The results of our measurements show that the measured dependencies of the transfer coefficient on frequency were distorted. This can be explained by the fact that the output signal reflected off the mismatched end of the manufactured hybrid meander system, and also that insertion losses were high. The experimental results correlated with the results obtained during the computer-based simulation (Figure 9a). The higher difference between results was achieved when the inductivity of the coils was 10 nH. The characteristics of the transfer coefficient were almost the same as achieved using CST Microwave Studio^® and Sonnet^® software when the inductivity of the coils was 10 nH (Figure 9b).

According to the results shown in Figure 9, it is possible to increase pass-band and input impedance of the slow-wave system using the inductors in the peripheral parts of the meander electrodes. Variations of retardation factor and input impedance of the HMH system were relatively small in the wide frequency range.

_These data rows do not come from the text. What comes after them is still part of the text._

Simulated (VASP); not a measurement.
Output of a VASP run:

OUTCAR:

3.2. Prediction Results Using the FFBN

We compared the prediction results of the ${\mathrm{S}}_{11}\left(\mathrm{f}\right)$ and ${\mathrm{S}}_{21}\left(\mathrm{f}\right)$ parameters obtained using the FFBN with the results of the MoM method (obtained using Sonnet^® software). The prediction of S-parameters of the HMH system was performed in three different cases:

• Inductivity of the helical turns $L_{\mathrm{i}}= 10 \mathrm{nH},$
• Inductivity of the helical turns $L_{\mathrm{i}}= 18 \mathrm{nH},$
• Inductivity of the helical turns $L_{\mathrm{i}}= 27 \mathrm{nH}.$

The comparison of the S- parameters of the HMH system, which were predicted using FFBN and calculated using the Sonnet^® software, are presented in Figure 10. The lowest mean differences between the calculated and predicted ${\mathrm{S}}_{11}\left(\mathrm{f}\right)$ and ${\mathrm{S}}_{21}\left(\mathrm{f}\right)$ characteristics were not large—the lowest mean differences were only 6.74% for ${\mathrm{S}}_{11}\left(\mathrm{f}\right)$, and 4.79% for ${\mathrm{S}}_{21}\left(\mathrm{f}\right)$. The lowest mean differences between the calculated and predicted results were 6.77% for ${\mathrm{S}}_{11}\left(\mathrm{f}\right)$ and 4.98% for ${\mathrm{S}}_{21}\left(\mathrm{f}\right)$ when the structure of the network was 18 × 15 × 4 (18 neurons in the first hidden layer, 15 neurons in the second hidden layer, and 4 neurons in the third hidden layer of the network), and the highest mean differences were 79.79% for ${\mathrm{S}}_{11}\left(\mathrm{f}\right)$ and 78.53% for ${\mathrm{S}}_{21}\left(\mathrm{f}\right)$ when the structure of the network was 18 × 8 × 6 and 10 nH inductors were used (Figure 10a). The lowest mean differences between the calculated and predicted results increased—but did not exceed 6.92% for ${\mathrm{S}}_{11}\left(\mathrm{f}\right)$ or 4.76% for ${\mathrm{S}}_{21}\left(\mathrm{f}\right)$, ${\mathrm{S}}_{21}\left(\mathrm{f}\right)$—when the structure of the network was 18 × 10 × 3, and the highest mean differences were 81.90% for ${\mathrm{S}}_{11}\left(\mathrm{f}\right)$ and 83.7% for ${\mathrm{S}}_{21}\left(\mathrm{f}\right)$ when the structure of the network was 18 × 7 × 9 and the inductivity of the helical turns was 18 nH (Figure 10b). Finally, the lowest mean differences between the calculated and predicted results decreased down to 6.53% for ${\mathrm{S}}_{11}\left(\mathrm{f}\right)$ and 4.64% for ${\mathrm{S}}_{21}\left(\mathrm{f}\right)$ when the structure of the network was 18 × 14 × 2, and the highest mean differences were 84.48% for ${\mathrm{S}}_{11}\left(\mathrm{f}\right)$ and 76.5% for ${\mathrm{S}}_{21}\left(\mathrm{f}\right)$ when the structure of the network was 18 × 15 × 8 and the inductivity of the helical turns was 27 nH (Figure 10c).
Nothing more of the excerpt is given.